Work is not the problem.
Selling your labour under capitalism is one type of work, but it flavours how we think about and experience all other types of work. When I spend a day doing physical work that I can see and understand — planting, repairing, cooking, building, sharing — I am tired, but not estranged. The effort makes sense. The work meets a visible need. I can point to what changed because it was personally meaningful.
There is a difference between being tired from effort and being depleted from abstraction.
When work is meaningless — when it disappears into systems I don’t control, metrics I don’t believe in, or outputs that never touch one’s own life — the exhaustion is not physical. It becomes a slow build up malaise and resentment. Eventually, we begin to believe that all work produces these feelings and we equate work with being inherently oppressive.
In Ivan Illich’s Tools for Conviviality, he argues that industrial systems strip people of their capacity for autonomous, meaningful action. The problem is not tied the act of putting out effort itself but surfaces when we examine issues like scale and control. When institutions grow beyond human scale, they turn us into operators rather than participants. Work stops being something we shape and understand. It becomes something shaped for us. The priorities, pace, and goals are set elsewhere. We are maintaining a system rather than responding to real, shared needs in our own lives.

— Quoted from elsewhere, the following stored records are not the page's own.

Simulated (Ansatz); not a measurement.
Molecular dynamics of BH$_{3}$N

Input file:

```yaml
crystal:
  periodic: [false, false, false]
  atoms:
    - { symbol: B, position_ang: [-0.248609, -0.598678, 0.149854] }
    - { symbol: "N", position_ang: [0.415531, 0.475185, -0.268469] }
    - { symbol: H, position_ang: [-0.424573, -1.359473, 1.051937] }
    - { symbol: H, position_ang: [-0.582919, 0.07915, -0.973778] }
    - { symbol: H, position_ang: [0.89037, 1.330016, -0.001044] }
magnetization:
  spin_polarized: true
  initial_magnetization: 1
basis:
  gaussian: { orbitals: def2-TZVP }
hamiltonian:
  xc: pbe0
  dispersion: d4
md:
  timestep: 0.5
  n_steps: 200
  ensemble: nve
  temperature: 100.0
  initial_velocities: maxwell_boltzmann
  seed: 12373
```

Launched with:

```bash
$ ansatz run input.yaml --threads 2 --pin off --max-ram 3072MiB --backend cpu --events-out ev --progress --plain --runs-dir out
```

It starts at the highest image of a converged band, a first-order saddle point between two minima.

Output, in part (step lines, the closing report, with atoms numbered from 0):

Illich suggests that convivial tools are those that allow people to shape their world directly and understand the consequences of their actions. In other words, tools and systems that preserve autonomy and buy in, creating connection between work and meaningful results.
E.F. Schumacher makes a similar argument in Small Is Beautiful. He asks what kind of work allows a person to develop into whole human beings while also serving real human needs. He critiques an economy that treats efficiency and output as the highest goals, even when that efficiency oppresses the worker and hurts the community. For Schumacher, good work is appropriately scaled. It is neither exploitative nor abstract. It is embedded in place and relationship. It is meaningful.
Both are pointing to the same fracture: we have confused productivity with meaning.
Under extractive systems, the rhythm becomes work, crash, repeat. We push past human limits, collapse, call it rest, and then return to the same pace. Over time, we internalize the belief that work itself is violence, that any effort is to blame.
But meaningful work does not follow this pattern. To see this, we need to reorient ourselves.
If work meets visible needs, if its pace is shaped by ecological and bodily limits rather than abstracted quarterly growth, if its benefits circulate back to those who do it, then effort can feel connective rather than corrosive.
Reorienting our relationship to work means changing the criteria. Instead of asking whether work is profitable or efficient, we ask whether it is intelligible, proportionate, and reciprocal. Does it meet real needs? Is it paced in a way that respects human limits? Does it strengthen the community that performs it? If we adopt those measures, meaningful work becomes easier to recognize. And once we can recognize it, we can begin to design our lives and communities around it.
Think of one kind of work you genuinely enjoy doing. It could be paid or unpaid. It might be cooking, teaching, building, organizing, gardening, writing, repairing, caring.
Now write brief answers to these questions:
What makes this work feel meaningful to you?
Can you see clearly what it produces or changes?
How are you connected to the outcome of your labour?
What pace does this work move at? Does it feel rushed or steady?
Is it done alone or with others?
Does it benefit more than just you?
Keep your answers concrete. Often, meaningful work shares a few traits: you can trace your effort to a visible result. From there, ask some final questions:
What would it look like if more of your labour carried these same qualities? How might you be able to reorient your life to make more room for meaningful work? How does your self-value or self-worth adjust decoupling your labour from a paid wage? How much meaningful work might you get accomplished in an 8-hour work day?
What Illich and Schumacher both point toward is not simply a critique of industrial labour, but a redefinition of its purpose. If work is meant to sustain life and develop human capacity, then our cultural lens has been distorted by treating wage income and efficiency as the primary measures of value. The exercise above is a small act of recalibration. By identifying what actually makes work feel meaningful, we begin to see that the dominant narrative is not inevitable. Meaningful work is not rare or naïve; it is simply obscured by capitalist systems that reward abstraction and scale. Shifting our viewpoint means recovering how we might judge labour and allowing that judgement to shape how we think about contribution, worth, and rest. That ideological shift becomes the necessary groundwork for deeper structural change.
References
Illich, Ivan. Tools for Conviviality. New York: Harper & Row, 1973.
Illich, Ivan. Shadow Work. London: Marion Boyars, 1981.
Schumacher, E.F. Small Is Beautiful: Economics as if People Mattered. London: Blond & Briggs, 1973.